An increase in competition could decrease sales or earnings.
We operate in a highly competitive industry. We compete directly with national, regional and
local providers of electrical and other industrial MRO supplies. Competition is primarily focused
in the local service area and is generally based on product line breadth, product availability,
service capabilities and price. Other sources of competition are buying groups formed by smaller
distributors to increase purchasing power and provide some cooperative marketing capability.
14
Some of our existing competitors have, and new market entrants may have, greater financial and
marketing resources than us. To the extent existing or future competitors seek to gain or retain
market share by reducing prices, we may be required to lower our prices for current services,
thereby adversely affecting financial results. Existing or future competitors also may seek to
compete with us for acquisitions, which could have the effect of increasing the price and reducing
the number of suitable acquisitions. In addition, it is possible that competitive pressures
resulting from industry consolidation could affect our growth and profit margins.
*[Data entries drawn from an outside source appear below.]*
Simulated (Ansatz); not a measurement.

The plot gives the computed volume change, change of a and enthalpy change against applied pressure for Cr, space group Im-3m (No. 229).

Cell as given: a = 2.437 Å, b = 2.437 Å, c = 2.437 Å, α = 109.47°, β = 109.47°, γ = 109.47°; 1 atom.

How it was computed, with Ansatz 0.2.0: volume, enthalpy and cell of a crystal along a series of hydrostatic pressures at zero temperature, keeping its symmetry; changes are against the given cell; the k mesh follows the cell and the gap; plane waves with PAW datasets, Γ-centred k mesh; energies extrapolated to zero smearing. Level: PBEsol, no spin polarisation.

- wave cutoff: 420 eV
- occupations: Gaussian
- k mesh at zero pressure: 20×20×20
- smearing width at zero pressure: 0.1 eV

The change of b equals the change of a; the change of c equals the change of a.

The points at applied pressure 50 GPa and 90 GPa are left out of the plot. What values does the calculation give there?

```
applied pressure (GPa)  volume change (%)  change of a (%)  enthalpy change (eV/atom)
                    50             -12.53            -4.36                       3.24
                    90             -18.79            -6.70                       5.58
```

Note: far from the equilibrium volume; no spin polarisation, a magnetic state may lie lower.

Loss of key suppliers or lack of product availability could decrease sales and earnings.
Most of our agreements with suppliers are terminable by either party on 60 days notice or
less. Our ten largest suppliers in 2006 accounted for approximately 33% of our purchases for the
period. Our largest supplier in 2006 was Eaton Corporation, through its Eaton Electrical division,
accounting for approximately 12% of our purchases. The loss of, or a substantial decrease in the
availability of, products from any of these suppliers, or the loss of key preferred supplier
agreements, could have a material adverse effect on our business. Supply interruptions could arise
from shortages of raw materials, labor disputes or weather conditions affecting products or
shipments, transportation disruptions, or other reasons beyond our control. In addition, certain
of our products, such as wire and conduit, are commodity-price-based products and may be subject to
significant price fluctuations which are beyond our control. An interruption of operations at any
of our distribution centers could have a material adverse effect on the operations of branches
served by the affected distribution center. Furthermore, we cannot be certain that particular
products or product lines will be available to us, or available in quantities sufficient to meet
customer demand. Such limited product access could cause us to be at a competitive disadvantage.
Acquisitions that we may undertake would involve a number of inherent risks, any of which could
cause us not to realize the benefits anticipated to result.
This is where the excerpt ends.